This mosaic is located in the House of the Menander in Pompeii at the entrance to the caldarium, the hot bath. The house taked its name from a painting believed to be of the fourth century BC Greek playwright Menander, located in a niche in the peristyle (colonnaded open court) of the house. Both the floors and the walls of the house were decorated in the Second Pompeiian Style and were likely constructed toward 20 BC. It is genberally accepted that the entire bath floor of the building was created by one master at one time. In having a private bath complex installed -- one of three such private baths in all Pompeii -- the owner advertised his wealth and status.
The mosaic depicts a black slave carrying oil bottles (askoi) into the bath complex. Both slave and bottles were commonplace in baths. Like the Priapus fresco also featured elsewere in this exhibit, the slave is a comedic figure with his large penis representing over-indulgence. However, his placement in the bath is no accident. Humor and the laughter which accompanied it were believed to avert the "evil eye", to which one was especially vulnerable while exposed and naked in the bath. The Romans believed that when someone looked at you enviously, you were exposed to harmful particles emitted from their eyes.

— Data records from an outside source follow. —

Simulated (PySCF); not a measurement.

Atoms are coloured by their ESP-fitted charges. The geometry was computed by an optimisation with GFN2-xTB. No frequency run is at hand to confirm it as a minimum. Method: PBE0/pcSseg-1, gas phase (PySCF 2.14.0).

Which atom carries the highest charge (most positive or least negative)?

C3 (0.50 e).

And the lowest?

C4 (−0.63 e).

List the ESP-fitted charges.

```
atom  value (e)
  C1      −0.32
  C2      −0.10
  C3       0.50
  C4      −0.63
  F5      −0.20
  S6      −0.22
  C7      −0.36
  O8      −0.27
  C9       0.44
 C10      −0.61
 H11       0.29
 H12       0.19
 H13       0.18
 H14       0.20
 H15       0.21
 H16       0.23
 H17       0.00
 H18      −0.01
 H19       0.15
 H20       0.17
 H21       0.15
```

The colour of the slave, arguably and Ethiopian -- this people was held by the Romans to be sun-darkened -- may have served as a warning to batheres that they were about to enter a hot bath. Bare-footed bather may have been thankful for this warning.
Though the slave's large penis draws attention to his sexulaity, his image was perhaps more apotropaic than simply sexual. He is an example of how protection from the supernatural could be one of the functions of sexual depiction.